IO, CREATE/INSERT, and External Data

Setup

In [1]:
import ibis
import os
hdfs_port = int(os.environ.get('IBIS_TEST_WEBHDFS_PORT', 50070))
user = os.environ.get('IBIS_TEST_WEBHDFS_USER', 'ubuntu')
hdfs = ibis.hdfs_connect(host='quickstart.cloudera', user=user, port=hdfs_port)
con = ibis.impala.connect(host='quickstart.cloudera', database='ibis_testing',
                          hdfs_client=hdfs)
ibis.options.interactive = True

Creating new Impala tables from Ibis expressions

Suppose you have an Ibis expression that produces a table:

In [2]:
table = con.table('functional_alltypes')

t2 = table[table, (table.bigint_col - table.int_col).name('foo')]

expr = (t2
        [t2.bigint_col > 30]
        .group_by('string_col')
        .aggregate(min_foo=lambda t: t.foo.min(),
                   max_foo=lambda t: t.foo.max(),
                   sum_foo=lambda t: t.foo.sum()))
expr
Out[2]:
../../_images/notebooks_tutorial_5-IO-Create-Insert-External-Data_4_0.png

To create a table in the database from the results of this expression, use the connection’s create_table method:

In [3]:
con.create_table('testing_table', expr, database='ibis_testing')

By default, this creates a table stored as Parquet format in HDFS. Support for views, external tables, configurable file formats, and so forth, will come in the future. Feedback on what kind of interface would be useful for that would help.

In [4]:
con.table('testing_table')
Out[4]:
../../_images/notebooks_tutorial_5-IO-Create-Insert-External-Data_8_0.png

Tables can be similarly dropped with drop_table

In [5]:
con.drop_table('testing_table', database='ibis_testing')

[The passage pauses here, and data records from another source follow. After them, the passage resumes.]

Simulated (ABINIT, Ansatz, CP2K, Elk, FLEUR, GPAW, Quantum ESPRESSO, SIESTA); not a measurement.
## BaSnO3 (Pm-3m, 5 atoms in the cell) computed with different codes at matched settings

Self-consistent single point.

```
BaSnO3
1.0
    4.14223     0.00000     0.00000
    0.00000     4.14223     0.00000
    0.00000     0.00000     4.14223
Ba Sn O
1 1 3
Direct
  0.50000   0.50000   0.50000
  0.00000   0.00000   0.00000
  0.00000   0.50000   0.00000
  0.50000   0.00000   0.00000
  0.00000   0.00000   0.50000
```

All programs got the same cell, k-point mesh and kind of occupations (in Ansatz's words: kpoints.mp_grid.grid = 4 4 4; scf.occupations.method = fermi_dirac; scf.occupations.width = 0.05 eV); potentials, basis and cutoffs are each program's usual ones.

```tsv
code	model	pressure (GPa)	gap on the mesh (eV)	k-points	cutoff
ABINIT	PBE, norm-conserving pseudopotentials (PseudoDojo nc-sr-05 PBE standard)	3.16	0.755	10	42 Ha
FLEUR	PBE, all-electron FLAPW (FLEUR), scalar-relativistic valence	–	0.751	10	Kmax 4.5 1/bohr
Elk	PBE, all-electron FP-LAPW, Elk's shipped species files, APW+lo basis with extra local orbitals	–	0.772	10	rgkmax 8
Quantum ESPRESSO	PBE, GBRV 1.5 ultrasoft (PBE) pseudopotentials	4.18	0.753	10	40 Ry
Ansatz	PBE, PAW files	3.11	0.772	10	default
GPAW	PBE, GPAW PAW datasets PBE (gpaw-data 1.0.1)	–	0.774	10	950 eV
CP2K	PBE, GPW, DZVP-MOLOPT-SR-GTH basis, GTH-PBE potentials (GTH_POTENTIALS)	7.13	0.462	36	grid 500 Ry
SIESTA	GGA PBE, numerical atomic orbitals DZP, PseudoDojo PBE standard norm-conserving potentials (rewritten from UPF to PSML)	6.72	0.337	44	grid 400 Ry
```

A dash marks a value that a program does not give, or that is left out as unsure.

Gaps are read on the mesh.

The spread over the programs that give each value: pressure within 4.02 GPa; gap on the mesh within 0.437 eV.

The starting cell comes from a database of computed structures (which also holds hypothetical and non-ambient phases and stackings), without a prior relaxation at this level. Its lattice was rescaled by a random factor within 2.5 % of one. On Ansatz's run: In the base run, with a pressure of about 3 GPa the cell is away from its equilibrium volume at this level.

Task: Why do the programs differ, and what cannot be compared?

Inserting data into existing Impala tables

The client’s insert method can append new data to an existing table or overwrite the data that is in there.

In [6]:
con.create_table('testing_table', expr)
con.table('testing_table')
Out[6]:
../../_images/notebooks_tutorial_5-IO-Create-Insert-External-Data_12_0.png
In [7]:
con.insert('testing_table', expr)
con.table('testing_table')
Out[7]:
../../_images/notebooks_tutorial_5-IO-Create-Insert-External-Data_13_0.png
In [8]:
con.drop_table('testing_table')

Uploading / downloading data from HDFS

If you’ve set up an HDFS connection, you can use the Ibis HDFS interface to look through your data and read and write files to and from HDFS:

In [9]:
hdfs = con.hdfs
hdfs.ls('/__ibis/ibis-testing-data')
Out[9]:
['avro',
 'awards_players.csv',
 'awards_players.parquet',
 'batting.csv',
 'batting.parquet',
 'csv',
 'diamonds.csv',
 'diamonds.parquet',
 'functional_alltypes.csv',
 'functional_alltypes.parquet',
 'ibis_testing.db',
 'parquet',
 'udf']
In [10]:
hdfs.ls('/__ibis/ibis-testing-data/parquet')
Out[10]:
['functional_alltypes',
 'tpch_customer',
 'tpch_lineitem',
 'tpch_nation',
 'tpch_orders',
 'tpch_part',
 'tpch_partsupp',
 'tpch_region',
 'tpch_supplier']

Suppose we wanted to download /__ibis/ibis-testing-data/parquet/functional_alltypes, which is a directory. We need only do:

In [11]:
!rm -rf parquet_dir/
hdfs.get('/__ibis/ibis-testing-data/parquet/functional_alltypes', 'parquet_dir')
Out[11]:
'/ibis/docs/source/notebooks/tutorial/parquet_dir'

Now we have that directory locally:

In [12]:
!ls parquet_dir/
9a41de519352ab07-4e76bc4d9fb5a789_1624886651_data.0.parq
9a41de519352ab07-4e76bc4d9fb5a78a_778826485_data.0.parq
9a41de519352ab07-4e76bc4d9fb5a78b_1277612014_data.0.parq

Files and directories can be written to HDFS just as easily using put:

In [13]:
path = '/__ibis/dir-write-example'
if hdfs.exists(path):
    hdfs.rmdir(path)
hdfs.put(path, 'parquet_dir', verbose=True)
Out[13]:
'/__ibis/dir-write-example'
In [14]:
hdfs.ls('/__ibis/dir-write-example')
Out[14]:
['9a41de519352ab07-4e76bc4d9fb5a789_1624886651_data.0.parq',
 '9a41de519352ab07-4e76bc4d9fb5a78a_778826485_data.0.parq',
 '9a41de519352ab07-4e76bc4d9fb5a78b_1277612014_data.0.parq']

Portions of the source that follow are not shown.